In Texas, Christian conservatives on the 15-member elected state board of education are close to a majority. And in states from California and Colorado, the religious Right or their conservative allies are campaigning for elected education jobs.

Critics say these candidates are pushing a message that runs from teaching creationism to implementing voucher systems that would allow parents to use government funds for religious schools.

The biggest teachers union, the National Education Association, recently released a report charging that the religious Right is at the heart of a conservative network mounting a “state-by-state assault on public education” as well as unions themselves.

Conservatives respond that such charges are scare-mongering, and say they are simply in the business of improving education. Donna Ballard, a preacher’s wife running for the Texas board, told the New York Times recently that she and her fellow right-wingers had made sure that “discipline and phonics are not dirty words any more”. There are nearly four million children in Texas state schools.

Among other initiatives, Christian conservatives have demanded the Texas state government’s education fund sell $40 million (Pounds 25m) worth of shares in the Walt Disney Company, accused of being anti-family because it has opened its theme parks to gay events.

The religious Right has been making its presence felt in school policy since the early 1990s. But, by some accounts, fear of extremism has funnelled more support to moderates, and several of the most active and outspoken Christian conservatives have lost their seats.

But in California, a leading candidate for the schools superintendency in Riverside County, with two million people, is David Wiebe, a California Baptist College professor. He has been grilled at public meetings over comments that creationism should be taught as a theory alongside evolution.

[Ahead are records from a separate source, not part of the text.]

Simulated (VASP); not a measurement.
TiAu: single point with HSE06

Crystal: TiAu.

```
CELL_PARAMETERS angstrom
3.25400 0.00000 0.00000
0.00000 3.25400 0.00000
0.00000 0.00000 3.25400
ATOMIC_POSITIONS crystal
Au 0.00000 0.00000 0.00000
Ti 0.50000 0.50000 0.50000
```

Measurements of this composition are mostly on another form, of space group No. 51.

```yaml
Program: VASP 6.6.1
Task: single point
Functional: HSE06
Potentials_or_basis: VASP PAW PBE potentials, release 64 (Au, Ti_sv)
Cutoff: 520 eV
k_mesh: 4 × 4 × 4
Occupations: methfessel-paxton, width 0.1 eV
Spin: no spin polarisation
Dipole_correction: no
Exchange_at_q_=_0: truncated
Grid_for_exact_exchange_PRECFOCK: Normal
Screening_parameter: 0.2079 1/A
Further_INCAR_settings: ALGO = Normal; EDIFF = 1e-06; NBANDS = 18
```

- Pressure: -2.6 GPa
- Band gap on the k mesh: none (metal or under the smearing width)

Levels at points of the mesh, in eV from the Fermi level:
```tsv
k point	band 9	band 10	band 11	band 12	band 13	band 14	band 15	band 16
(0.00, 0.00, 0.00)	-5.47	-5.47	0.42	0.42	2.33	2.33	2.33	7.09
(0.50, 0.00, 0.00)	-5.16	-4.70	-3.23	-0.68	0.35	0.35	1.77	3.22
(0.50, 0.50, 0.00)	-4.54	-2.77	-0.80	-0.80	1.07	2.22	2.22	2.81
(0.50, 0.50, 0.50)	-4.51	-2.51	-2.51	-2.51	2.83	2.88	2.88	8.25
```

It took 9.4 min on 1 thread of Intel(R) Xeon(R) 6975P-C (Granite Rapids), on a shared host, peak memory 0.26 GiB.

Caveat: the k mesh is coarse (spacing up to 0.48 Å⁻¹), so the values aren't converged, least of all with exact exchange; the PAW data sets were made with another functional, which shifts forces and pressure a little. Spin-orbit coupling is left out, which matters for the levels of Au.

The Republican candidate for the job of California’s superintendent of public instruction, meanwhile, is Gloria Matta Tuchman, an elementary school teacher for 33 years. Ms Tuchman, who led the successful campaign to end bilingual teaching in California schools this year, supports school vouchers, but has otherwise kept to a moderate line. But Howard Ahmanson, a wealthy businessman well-known for his support for conservative Christian causes, has given $175,000 to her campaign.

Tim O’Brien, a staff member with the civil rights watchdog group People for the American Way, cited the Wiebe and Tuchman campaigns as part of an ambitious effort by the religious right to gain control of state education.“The religious right is active in California school races this year at unprecedented levels, reaching to the top of the public education school system,” he said.